Pardon the break from useful content and indulge me in a need for companionship.  Friends, it has been the better part of a week since I’ve gotten so much as a hug, and I am simply not put together this way.  The caveat of being open and wearing my heart on my sleeve is that I get lonely.  Yes, it is possible for someone polyamorous to be lonely, and tonight I have gone through all the stages of loneliness, from angry to sad to numb to “let’s make a terrible decision we’ll regret later”.

Hubby is currently away on a trip with A that started while I was away for work, which means I haven’t seen him since Monday, and even that was a fly-by event.  He also forgot his phone at home, and while he has been calling to check in from A’s phone I can’t just text or call him with an issue.  Besides, the man’s on vacation.

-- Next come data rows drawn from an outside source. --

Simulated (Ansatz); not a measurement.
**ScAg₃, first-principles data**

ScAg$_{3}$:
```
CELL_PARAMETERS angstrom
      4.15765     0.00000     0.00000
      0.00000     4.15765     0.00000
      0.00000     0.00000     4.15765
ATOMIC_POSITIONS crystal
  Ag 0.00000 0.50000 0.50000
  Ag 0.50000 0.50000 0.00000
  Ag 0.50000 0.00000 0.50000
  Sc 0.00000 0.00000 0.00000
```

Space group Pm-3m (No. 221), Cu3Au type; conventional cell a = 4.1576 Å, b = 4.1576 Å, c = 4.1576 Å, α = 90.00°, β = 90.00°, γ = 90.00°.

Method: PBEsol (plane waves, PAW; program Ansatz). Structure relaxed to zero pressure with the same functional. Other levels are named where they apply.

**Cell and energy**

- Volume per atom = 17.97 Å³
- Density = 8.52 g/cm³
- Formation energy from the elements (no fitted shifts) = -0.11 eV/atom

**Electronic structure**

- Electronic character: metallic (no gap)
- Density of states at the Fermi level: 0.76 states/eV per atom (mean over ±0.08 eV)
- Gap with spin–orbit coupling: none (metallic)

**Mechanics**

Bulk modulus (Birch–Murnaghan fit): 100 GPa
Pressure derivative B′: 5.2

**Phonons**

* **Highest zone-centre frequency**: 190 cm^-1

With the weekend to myself I made plans.  Oh, the plans I made.  One by one each and every single plan I set in motion for this weekend has backfired or jumped ship, even the highly anticipated time I had planned with my new beau, so it’s been am emotional rollercoaster through a Blue Moon.

Now here I am, unable to sleep, unable to call, and unable to find any rhyme or reason to my emotions.  I am not someone given to fits of depression and loneliness, but it has been an unusually rough week healthwise, which always plays with my stability.  What to I do, friends, aside from sit on the internet at 2am desperately searching for someone else who might be up?  Frankly, that’s it.  I suck it up like a big girl and hope for a better day tomorrow.  I resist a million puling posts about being lonely and pent-up and hope I don’t say anything I might later regret.  I wait for Hubby to return on Monday and hope there’s a hug for me in there somewhere.  I refuse to let myself go back to a place where bad decisions are made by emotions and my only means of outlet is destruction, distraction, and pushing everyone I love away from me.  After all, how does that help my case of loneliness?  It doesn’t, that’s how.

Go now.  Why aren’t you in bed?

Namaste.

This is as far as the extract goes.